By AUGUSTINER ODUOR

Tears flowed freely as events that marked one of Africa’s largest genocide were replayed.

Sixteen years after the Rwandan genocide claimed more than 800,000 lives in 100 days, a recollection of the events that led to the mass killings presents a bond that the Rwandese have painfully tapped to rebuild their lives.

Delegates in the quiet UN conference hall, Gigiri, emotionally marked 16 years after the genocide.

The attentive audience soaked their handkerchiefs in tears as the memories of the 1994 genocide was evoked, with explanations of the long road of struggle of survivors and the pain of the healing process.

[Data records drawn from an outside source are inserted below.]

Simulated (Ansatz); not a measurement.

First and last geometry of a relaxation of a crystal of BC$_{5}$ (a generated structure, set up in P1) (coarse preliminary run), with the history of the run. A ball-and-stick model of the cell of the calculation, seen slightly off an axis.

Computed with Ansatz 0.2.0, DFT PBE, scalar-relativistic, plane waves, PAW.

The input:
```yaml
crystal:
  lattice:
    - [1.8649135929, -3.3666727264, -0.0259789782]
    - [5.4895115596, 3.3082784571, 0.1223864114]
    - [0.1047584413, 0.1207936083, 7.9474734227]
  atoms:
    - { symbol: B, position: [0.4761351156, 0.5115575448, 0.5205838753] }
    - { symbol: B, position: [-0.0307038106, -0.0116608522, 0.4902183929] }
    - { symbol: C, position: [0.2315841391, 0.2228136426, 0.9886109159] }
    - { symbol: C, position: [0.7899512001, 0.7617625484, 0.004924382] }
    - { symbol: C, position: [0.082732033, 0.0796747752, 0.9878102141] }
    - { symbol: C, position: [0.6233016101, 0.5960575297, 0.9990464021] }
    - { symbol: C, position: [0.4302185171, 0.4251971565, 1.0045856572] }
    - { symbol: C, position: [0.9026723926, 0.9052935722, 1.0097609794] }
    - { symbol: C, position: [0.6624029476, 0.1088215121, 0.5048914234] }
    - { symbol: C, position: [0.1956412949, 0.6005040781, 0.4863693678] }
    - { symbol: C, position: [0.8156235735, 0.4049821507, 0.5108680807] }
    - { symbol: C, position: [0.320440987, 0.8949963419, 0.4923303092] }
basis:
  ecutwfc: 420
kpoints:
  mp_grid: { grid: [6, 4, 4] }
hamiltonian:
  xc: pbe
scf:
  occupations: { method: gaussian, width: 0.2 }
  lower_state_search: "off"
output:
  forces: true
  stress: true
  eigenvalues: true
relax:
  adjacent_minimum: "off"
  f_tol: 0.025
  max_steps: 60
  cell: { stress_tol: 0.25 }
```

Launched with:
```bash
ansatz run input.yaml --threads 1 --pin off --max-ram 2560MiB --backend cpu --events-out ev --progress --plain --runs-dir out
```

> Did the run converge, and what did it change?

The audience from various countries that gathered in solidarity with Rwanda sobbed in silence as a poem based on a true story was recited.

The poem recollected how a young boy watched helplessly from his hiding place as his father was battered to death, his mother and the little sister gang raped.

"After my father was killed, men in uniform raped my mother in turns as another group of men in uniform and civilians raped my 12-year-old sister. They chopped my mother breast, cut her neck. Blood gushed out and that was the last time I saw her alive," went the poem.

A short clip of confession and reconciliation struggles between the killers and survivors of the violence revealed the painful sacrifices people have had to make in Rwanda.

"How can I forgive someone who raped me, killed my husband and our six children?" asked a woman in the clip.

Escape death

Mr William Kayonga, the high commissioner and permanent representative of Rwanda to the UN-Habitat said they have made remarkable efforts towards reconciliation and justice.

Mr Yves Kamurunsi, a survivor said: "If you escape death, that is when you appreciate life. I think our future will be better than the last 16 years. Today, even when something saddens me, I look for a reason to be happy."

But amid the hard realities that the country has faced in its reconciliation and justice efforts, victims still face many challenges today.

Kamurunsi said: "Orphans are still unable to attend schools, widows who lost their homes and who raise children conceived through rape still face rejection in various quarters."

The statistics paint a grim picture of the occurrence that only lasted 100 days and will live with the country’s citizens for centuries.

As the country marked its anniversary under the theme Justice Reconciliation and Reintegration, a loud call to prevent a repeat of the genocide was made.

"The world will not be destroyed by those who do evil against it but by those who observe and do nothing about it," said Anania Nduwamungu, a pastor from Rwanda.

In a statement read on his behalf by UN Under-Secretary Anna Tibaijuka, the UN Secretary-General Ban Ki-moon, said: "Together let us pledge our determination to prevent genocide as the best way to remember those who lost their lives so tragically in Rwanda."